加茂遺跡 (川西市) 出土 弥生土器
加茂遺跡 (川西市) 出土 弥生土器

Kamo Site

archaeological-sitenational-historic-sitehistoryjapan
4 min read

In 1911, someone digging on the eastern slope of the Itami Plateau unearthed a dotaku, a ritual bronze bell cast two thousand years ago by people who buried these enigmatic objects on hillsides as offerings to ensure bountiful rice harvests. That single bell cracked open a window into one of the Kansai region's most significant ancient settlements. Over the following century, 225 separate excavations at the Kamo site in Kawanishi, Hyogo Prefecture, revealed a moated village stretching 800 meters east to west and 400 meters north to south, with traces of human habitation spanning from the Paleolithic era through the Heian period. Japan designated it a National Historic Site in 2000.

The Bell on the Hillside

Dotaku are among the most distinctive artifacts of the Yayoi period, the era roughly spanning 300 BCE to 300 CE when wet-rice agriculture, metalworking, and settled village life transformed the Japanese archipelago. These clapperless bronze bells were not instruments for making sound. Their walls were cast too thin to ring when struck. Instead, they were ritual objects, often decorated with images of granaries, deer, and dragonflies, the natural enemies of rice-devouring insects. Communities buried them on isolated hillsides, sometimes singly, sometimes in groups that may have symbolized the unity of allied clans. The dotaku found at the Kamo site in 1911 signaled that something far larger lay beneath the plateau's edge, waiting to be uncovered.

Layers Beneath the Plateau

The Kamo site sits at about 40 meters elevation on the edge of the Itami Plateau, where the Ina River flows from the Hokusetsu Hills toward the Nishisetsu Plain. After the initial dotaku discovery, archaeologists found a stone tool production site, evidence that this was not just a farming village but a manufacturing center. Beginning in 1952, systematic excavations continued for over five decades, ultimately cataloguing remains from the Paleolithic period all the way through the Heian period. But the heart of the site belongs to the middle Yayoi period, when the settlement reached its greatest extent. Excavators uncovered six pillar-supported buildings, 40 pit dwellings, 22 square grooved tombs, 12 earthenware coffin burials, and 38 wooden coffin and pit tombs.

Portrait of a Yayoi Village

The layout of the Kamo settlement reveals a community with clear social organization. A moat encircled the entire village, separating the living from the surrounding landscape. The eastern half, situated on higher ground, served as the residential center and yielded the greatest concentration of Yayoi pottery and everyday artifacts. The western portion was reserved for the dead, with tombs clustered together in a distinct funerary zone. In 1992, archaeologists uncovered the foundations of a large pillar-supported building enclosed within a square boundary. Its size and prominent placement suggest it was either the residence of a village chieftain or a structure of religious significance, a ceremonial hall where the community gathered for rituals that may have included the very rites for which the dotaku bells were cast.
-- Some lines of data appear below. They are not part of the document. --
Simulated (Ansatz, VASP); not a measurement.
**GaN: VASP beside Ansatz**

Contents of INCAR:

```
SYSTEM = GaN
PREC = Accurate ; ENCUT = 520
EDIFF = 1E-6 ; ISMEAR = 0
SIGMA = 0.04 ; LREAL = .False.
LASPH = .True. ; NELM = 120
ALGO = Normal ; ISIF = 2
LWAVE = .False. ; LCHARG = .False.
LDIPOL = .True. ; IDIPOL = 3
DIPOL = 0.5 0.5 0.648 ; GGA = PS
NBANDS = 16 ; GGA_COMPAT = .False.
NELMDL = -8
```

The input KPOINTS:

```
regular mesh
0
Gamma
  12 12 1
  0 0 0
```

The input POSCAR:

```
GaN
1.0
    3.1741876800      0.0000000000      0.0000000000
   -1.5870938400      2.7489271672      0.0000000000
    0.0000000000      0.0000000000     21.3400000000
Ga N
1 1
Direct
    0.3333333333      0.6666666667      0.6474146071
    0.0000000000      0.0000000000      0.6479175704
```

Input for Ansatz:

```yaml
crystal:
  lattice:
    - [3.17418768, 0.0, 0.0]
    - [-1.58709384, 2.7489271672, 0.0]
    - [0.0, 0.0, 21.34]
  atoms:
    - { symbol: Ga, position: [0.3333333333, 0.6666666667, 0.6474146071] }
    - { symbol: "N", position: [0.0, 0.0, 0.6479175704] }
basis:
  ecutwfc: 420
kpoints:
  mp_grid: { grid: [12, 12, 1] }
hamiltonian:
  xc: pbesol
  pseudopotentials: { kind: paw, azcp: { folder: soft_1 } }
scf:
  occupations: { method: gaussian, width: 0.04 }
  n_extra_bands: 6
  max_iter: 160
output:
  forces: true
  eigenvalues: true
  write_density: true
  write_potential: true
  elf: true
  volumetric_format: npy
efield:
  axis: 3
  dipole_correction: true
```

From Excavation to Exhibition

The Kamo site has not simply been studied and forgotten. In 1936, a museum opened near the excavation to display the earthenware and stone tools being recovered. A larger facility followed in 1993, exhibiting relics from Kamo and other archaeological sites around Kawanishi city. Together, these institutions preserve a tangible connection to the people who lived on this plateau millennia ago, shaping clay into storage jars, chipping stone into cutting tools, and burying their dead with care in wooden coffins oriented toward the setting sun. The site lies about a 20-minute walk from Kawanishi-Ikeda Station on the JR West Fukuchiyama Line, placing one of Japan's most thoroughly excavated Yayoi settlements within easy reach of modern Osaka.

From the Air

Located at 34.821N, 135.408E on the Itami Plateau in Kawanishi, Hyogo Prefecture, at the very southern tip of the city. The site sits on the plateau edge above the Ina River valley. From the air, look for the suburban development at the plateau's margin where Kawanishi meets the flat plain. Osaka Itami Airport (RJOO) is approximately 4 km to the south-southeast, making this site easily visible on approach. Kansai International Airport (RJBB) lies about 50 km south. Best viewed at 2,000-3,000 ft AGL. The archaeological site itself is not architecturally prominent but the plateau edge and river junction are clearly identifiable.